The City of Chicago and the Consumer Financial Protection Bureau will join forces to crack down on the city’s non-bank lenders.
In the first information sharing agreement between a city and the CFPB, Chicago has agreed to share information about scams involving pay-day lenders and other financial institutions with the CFPB. The deal is just one aspect of broader actions taken by the city to combat predatory lending.
The city will target non-banks with new ordinances to regulate and license debt collectors, as well as implement new zoning regulations to limit the proliferation of payday lenders and auto-title loan stores, the city said in a press release.
A partnership with the city is one step in the CFPB’s overall program to supervise non-bank lenders. “We are launching brand new federal supervision of payday lenders and debt collectors and credit reporting companies,” CFPB Director Richard Cordray said at a press conference with Chicago Mayor Rahm Emanuel on Dec. 5. “Because of your close relationship with your constituents, you have a unique ability to help us spread our reach more broadly.”
Partnerships with cities are the latest avenue through which the CFPB has sought to extend its information network. And Cordray has indicated the CFPB will continue to look for partnerships with cities throughout the country, according to the American Banker.

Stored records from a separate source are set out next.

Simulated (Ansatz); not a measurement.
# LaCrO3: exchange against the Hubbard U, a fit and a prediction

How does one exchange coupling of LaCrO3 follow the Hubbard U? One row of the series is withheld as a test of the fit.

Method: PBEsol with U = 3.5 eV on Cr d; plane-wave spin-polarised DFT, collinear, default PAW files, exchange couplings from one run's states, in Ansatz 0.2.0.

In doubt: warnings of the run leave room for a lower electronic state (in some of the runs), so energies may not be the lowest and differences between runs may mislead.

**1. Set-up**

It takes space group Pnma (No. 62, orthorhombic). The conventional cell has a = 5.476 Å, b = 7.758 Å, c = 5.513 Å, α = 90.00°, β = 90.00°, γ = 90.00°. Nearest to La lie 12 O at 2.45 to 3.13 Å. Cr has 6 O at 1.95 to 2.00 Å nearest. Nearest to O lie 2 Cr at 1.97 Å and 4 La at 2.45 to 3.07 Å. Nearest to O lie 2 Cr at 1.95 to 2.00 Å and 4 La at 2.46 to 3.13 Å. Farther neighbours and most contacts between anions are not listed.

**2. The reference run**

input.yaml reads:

These partnerships could be a turning point for a project that has brought more failure than success for the CFPB. Earlier this year an information sharing agreement with the state attorneys general stalled; four Republican AGs even joined a lawsuit which has challenged the constitutionality of the Dodd-Frank Act. But now, in addition to the City of Chicago, the CFPB added an information sharing agreement with the Department of Justice on Dec. 6. And the mayor of Columbus, Ohio already has indicate interest in a similar partnership.